Spaceports & Spidersilk April 2017 by Marcie Tentchoff (emag review).

April 29, 2017 | By | Reply More

‘Spaceports And Spidersilk’ is a small magazine of fantasy and Science Fiction aimed at young readers which features a mix of poetry and fiction. The kindle edition is easily navigable from the contents page.

The first story is ‘The Five-Star Underwear’ by Rebecca Linam. Narrator Jake and his pal Brandon are cycling to school when they hear a truck bearing down on them. At least, they think it’s a truck. They’re knocked flying and on recovery see no vehicle but only a few boxes scattered in the road. Brandon has ‘had an accident’ after this terrifying event but luckily one of the boxes contains brand new underwear. He dons it and proceeds to school where strange events happen. Light-hearted and inventive, this was an enjoyable read.

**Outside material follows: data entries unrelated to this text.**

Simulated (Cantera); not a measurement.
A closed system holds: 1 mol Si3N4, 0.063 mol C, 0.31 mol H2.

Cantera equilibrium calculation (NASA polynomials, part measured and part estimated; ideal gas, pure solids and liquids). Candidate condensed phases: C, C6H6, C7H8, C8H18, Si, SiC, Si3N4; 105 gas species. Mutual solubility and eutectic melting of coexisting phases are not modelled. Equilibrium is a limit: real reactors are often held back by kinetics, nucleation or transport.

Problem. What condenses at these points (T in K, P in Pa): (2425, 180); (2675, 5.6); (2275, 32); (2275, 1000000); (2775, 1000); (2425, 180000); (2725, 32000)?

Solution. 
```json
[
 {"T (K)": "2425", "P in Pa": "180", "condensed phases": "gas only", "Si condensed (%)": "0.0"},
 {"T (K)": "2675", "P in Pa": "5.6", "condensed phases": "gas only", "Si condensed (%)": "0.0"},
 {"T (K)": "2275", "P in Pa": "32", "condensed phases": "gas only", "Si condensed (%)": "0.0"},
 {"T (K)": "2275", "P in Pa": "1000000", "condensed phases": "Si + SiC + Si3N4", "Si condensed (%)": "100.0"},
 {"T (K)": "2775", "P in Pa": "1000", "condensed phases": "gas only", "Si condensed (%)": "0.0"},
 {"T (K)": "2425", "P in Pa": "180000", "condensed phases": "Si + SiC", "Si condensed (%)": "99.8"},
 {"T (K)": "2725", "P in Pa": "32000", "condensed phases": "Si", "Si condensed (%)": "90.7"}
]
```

Even more inventive is ‘All the World’s A Stage’ by Michael S. Collins. A graffiti girl painted on a school wall steps off it and goes to join a class. She tells the teacher she’s new, which is certainly true. A neat fantasy with a clever ending.

‘Cydonia Based Egg for Rent (short term)’ by Russell Hemmell is the story of Jess, a girl living in a dome on Mars who is bullied by other children. Few go outside the dome but she does and meets another girl named Gaia, a very odd girl indeed. This was okay but the writing went wonky in places, possibly just typos.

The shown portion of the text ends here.